Justice

Elizabeth Warren Speech On #BlackLivesMatter Highlights Key Injustices

September 28th 2015

On Sunday, Sen. Elizabeth Warren (D-Mass.) gave a speech on civil rights, racial injustice, and police brutality—a speech that Black Lives Matter activist Shaun King called "the best speech" he'd heard from a politician on these issues.

Politicians, by and large, have failed to fully connect with the Black Lives Matter movement. Attempts to understand and articulate the concerns of its members have fallen short of expectations, by focusing too much on the economic side of the issue, or distancing themselves from the problems of policing that have prompted protests throughout the country. Sen. Elizabeth Warren appeared to fill that political void, effectively articulating issues important to the Black Lives Matter movement.

Warren spoke at length about issues of racial injustice at the Edward M. Kennedy Institute for the United States Senate, as part of the organization's "Getting to the Point" speaker series. Her apparent appreciation for the Black Lives Matter movement and its social justice objectives came across loud and clear, especially as she called for comprehensive policing reform and drew parallels between today's protestors and Civil Rights activists from the 1960s.

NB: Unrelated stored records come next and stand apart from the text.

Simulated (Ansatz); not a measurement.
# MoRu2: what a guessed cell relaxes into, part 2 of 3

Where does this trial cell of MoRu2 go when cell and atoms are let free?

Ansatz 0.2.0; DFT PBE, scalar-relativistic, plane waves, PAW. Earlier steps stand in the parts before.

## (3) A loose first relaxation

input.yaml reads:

RELATED: Shutting Down the Most Common Attacks on Black Lives Matter

"I speak today with the full knowledge that I have not personally experienced and can never truly understand the fear, the oppression, and the pain that confronts African Americans every day," Warren said. "But none of us can ignore what is happening in this country. Not when our Black friends, family, neighbors literally fear dying in the streets."

The federal lawmaker lauded the work of Black Lives Matter leaders and offered her unambiguous endorsement of the ongoing protest movement—a move that Democratic presidential candidates such as Hillary Clinton have shied away from, reluctant to fully sign off on the group's political activities.

RELATED: Hillary Clinton Responds to Black Lives Matter Activists In New Hampshire

Warren, who said that she is not running for president, spoke about the underlying, social dynamics driving the movement, including the role of economic inequality in racial injustice.

"Economic justice is not—and has never been—sufficient to ensure racial justice," Warren stated. "Owning a home won't stop someone from burning a cross on the front lawn. Admission to a school won't prevent a beating on the sidewalk outside. But when Dr. King led hundreds of thousands of people to march on Washington, he talked about an end to violence, access to voting, and economic opportunity."

It was Warren's ability to illustrate the relationship between structural racism in the U.S. and the country's ongoing policing problems that impressed many who heard her speech. DeRay Mckesson, one of the leading figures of the Black Lives Matter movement, told the Washington Post that he hoped to meet Warren, explaining that Warren, "better than any political leader I've yet heard, understands the protests as a matter of life or death—that the American dream has been sustained by an intentional violence and that the uprisings have been the result of years of lived trauma."

"At times, Warren's speech read as if it could have been authored by the activists themselves—unyielding in its criticism of police violence and even invoking the phrase 'hands up, don't shoot,' a Ferguson rallying cry that conservatives have attacked as a lie because the Justice Department concluded that Michael Brown's hands were most likely not up in the air when he was shot and killed by Darren Wilson," the Washington Post's Wesley Lowery wrote. Lowery has been reporting on the movement since its inception.

RELATED: The Black Lives Matter Activists Have a Plan: Campaign Zero

Warren also touched on many of the points that Campaign Zero, a team of activists who put forward a plan to resolve racial injustice in America, highlighted in their policy proposal. Understanding the interconnectedness of these issues, they argue, is central to coming up with a solution. And that's exactly what Warren appeared to do—recognize that these issues are not mutually exclusive.

"The first civil rights battles were hard fought. But they established that Black Lives Matter. That Black Citizens Matter. That Black Families Matter. Half a century later, we have made real progress, but we have not made enough progress," Warren concluded. "As Senator Kennedy said in his first floor speech, 'This is not a political issue. It is a moral issue, to be resolved through political means.' So it comes to us to continue the fight, to make, as John Lewis said, the 'necessary trouble' until we can truly say that in America, every citizen enjoys the conditions of freedom."